In 1994 there was a magazine called Science Fiction Universe and the first issue had a cover story stating that the next Star Wars trilogy was only three years away.

Someone please correct me if I’m wrong, but the 1995 Faces/THX vhs of the OT was literally advertised as “The Original Version, One Last Time.” For whatever reason, I don’t think I’d put it together that it meant George would be making changes to the films.

In November of 1996 I saw Star Trek: First Contact on opening night (with vfx by John Knoll!) while my mom took my sister to see Jingle All The Way, which of course co-starred Jake Lloyd not long before he would be cast as a young Anakin.

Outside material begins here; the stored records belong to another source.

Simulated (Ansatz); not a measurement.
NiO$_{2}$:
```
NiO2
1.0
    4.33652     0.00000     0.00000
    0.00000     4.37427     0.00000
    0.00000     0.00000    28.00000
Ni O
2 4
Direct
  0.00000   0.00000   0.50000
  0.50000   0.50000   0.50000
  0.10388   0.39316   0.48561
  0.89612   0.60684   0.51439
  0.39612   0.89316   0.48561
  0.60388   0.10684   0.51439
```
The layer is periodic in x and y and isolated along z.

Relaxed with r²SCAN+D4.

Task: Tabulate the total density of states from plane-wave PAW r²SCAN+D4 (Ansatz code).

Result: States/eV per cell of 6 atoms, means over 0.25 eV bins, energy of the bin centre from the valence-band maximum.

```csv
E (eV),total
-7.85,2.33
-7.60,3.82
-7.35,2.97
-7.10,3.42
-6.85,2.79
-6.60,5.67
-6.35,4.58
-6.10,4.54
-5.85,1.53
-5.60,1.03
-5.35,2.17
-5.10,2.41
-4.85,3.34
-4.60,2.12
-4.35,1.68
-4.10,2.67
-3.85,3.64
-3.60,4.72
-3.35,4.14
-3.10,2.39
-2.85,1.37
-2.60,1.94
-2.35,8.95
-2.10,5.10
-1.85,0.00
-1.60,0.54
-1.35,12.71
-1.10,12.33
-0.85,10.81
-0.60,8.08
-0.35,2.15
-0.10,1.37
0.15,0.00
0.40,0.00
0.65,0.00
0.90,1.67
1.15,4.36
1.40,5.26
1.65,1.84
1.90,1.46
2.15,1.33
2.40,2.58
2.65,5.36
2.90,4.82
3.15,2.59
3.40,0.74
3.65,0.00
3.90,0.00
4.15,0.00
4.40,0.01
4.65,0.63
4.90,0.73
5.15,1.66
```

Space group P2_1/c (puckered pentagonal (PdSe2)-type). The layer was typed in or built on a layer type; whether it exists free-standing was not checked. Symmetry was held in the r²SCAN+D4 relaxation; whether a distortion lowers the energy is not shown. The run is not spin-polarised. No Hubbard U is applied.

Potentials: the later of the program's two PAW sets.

When we met up in the parking lot afterwards, they mentioned that they saw a preview in front of Jingle All The Way announcing that the Star Wars movies were going to be released in theaters again starting in January.

This was news to me.

I also vaguely remember them saying something about there being new special effects, and at some point in January I very clearly remember seeing an ad on tv with the “praxis shockwave” added to the Death Star explosion.

Anyway, I remember my mom taking me to see ANH on opening weekend. Maybe one or two of my friends was with me. I somehow didn’t notice the change to the Han/Greedo scene until almost a year later watching it on letterboxed vhs. The newly added Jabba scene kinda overshadowed it anyway. I always loved how funny and goofy and cartoony this cg Jabba looked and kinda missed it when the model was redone for the dvd in 2004.

My mom took me to see Empire a week or so after it opened in late February. It was during the week, so it was a much different experience than the huge crowd for ANH.

The thing that still sticks out in my memory about RotJ, which I saw with some friends on opening weekend in mid March, was how LOUD Luke’s lightsaber was. I was eleven (closer to twelve) and had seen the movies multiple times either on USA Network or on vhs, so pretty much all of the changes were noticeable to me. The new piece of music John Williams wrote for the ending felt much more epic and went along well with the sweeping new Galactic Celebration montage.

Of course, in the years since I’ve come to appreciate and mainly prefer the original versions that much more, maybe because they’ve been suppressed by the very man who created them.

As cool as it was for me as a kid growing up in the 90’s to see these three films I’d known as classics for the very first time on the big screen with updated technology, I think George would’ve done better to leave well enough alone and not change a thing.

But in November of ‘98, as I watched that first teaser for TPM and saw the newer Lucasfilm logo and cg dewbacks and rontos, I got the feeling deep down that the Special Edition was going to be considered the “official” version of the OT going forward.

Still, I never would’ve imagined that George would not only make further revisions (if only logical to make the OT of a piece with the prequels) but also take such a disdainful view of the unaltered versions. The enthusiasm and ingenuity demonstrated by the community on these forums is what brought me here in the first place and I am grateful to have found fellow fans who care about preserving the legacy of this franchise.